Chapter 3: Article 78, UCMJ Accessory After the Fact
§ 3:1
Elements
§ 3:2
Discussion
§ 3:3
Qualifying Acts
§ 3:4
Practice Pointers
§ 3:5
Standard Instructions
§ 3:6
Maximum Punishment
§ 3:1 – Elements
§ 3:2 – Discussion
This area of the law plainly established criminal liability for individuals that assist a perpetrator after an offense is committed. Accessory after the fact is not a lesser included offense of the underlying crime. The offense must be separately charged.[1]

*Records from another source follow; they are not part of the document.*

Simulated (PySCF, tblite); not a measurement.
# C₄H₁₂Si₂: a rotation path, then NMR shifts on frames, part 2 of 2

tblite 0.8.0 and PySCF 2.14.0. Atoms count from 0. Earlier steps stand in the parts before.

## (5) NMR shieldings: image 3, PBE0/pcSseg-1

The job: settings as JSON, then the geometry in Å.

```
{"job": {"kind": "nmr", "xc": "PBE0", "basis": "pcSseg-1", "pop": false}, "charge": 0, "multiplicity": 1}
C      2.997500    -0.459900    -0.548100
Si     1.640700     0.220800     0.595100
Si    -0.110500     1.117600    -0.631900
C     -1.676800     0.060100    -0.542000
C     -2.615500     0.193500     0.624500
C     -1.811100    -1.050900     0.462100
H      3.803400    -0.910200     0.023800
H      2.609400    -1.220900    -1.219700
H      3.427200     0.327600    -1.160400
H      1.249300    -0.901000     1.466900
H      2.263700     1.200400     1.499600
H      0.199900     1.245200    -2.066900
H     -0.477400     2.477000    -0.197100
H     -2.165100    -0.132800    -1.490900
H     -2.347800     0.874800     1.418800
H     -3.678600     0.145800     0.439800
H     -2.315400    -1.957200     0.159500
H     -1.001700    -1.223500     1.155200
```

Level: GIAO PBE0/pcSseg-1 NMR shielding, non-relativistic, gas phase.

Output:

Whether a person is a principal or an accessory can be fact dependent. Some conspiracies call for individuals to assist in avoiding the detection of the offense by law enforcement. Under those circumstances, the accused may be a principal. It follows that co-perpetrators of an offense cannot also be held criminally liable as an accessory after the fact.
Generally, however, to be criminally liable as an accessory after the fact, the receiving, comforting, or assistance must occur after the principal commits an offense.
Counsel must be careful to analyze the purpose of the assistance under the fourth element. If the purpose of the assistance was to accomplish to goals of the offense, the accused is a principal. If the purpose of the assistance was to hinder the apprehension, trial, or punishment of the principal, then the offense is properly charged under Article 78.
§ 3:3 – Qualifying Acts
The case law in this area has overwhelmingly developed within the context of the offense of larceny. Larceny is a continuing offense. It is common for additional players to become involved after the offense was committed. Typical fact patterns that constitute violations of Article 78 include:
-Falsely informing investigators that someone other than the actual perpetrator committed an offense[3];
-Providing supplies to clean weapons used to commit various offenses[4]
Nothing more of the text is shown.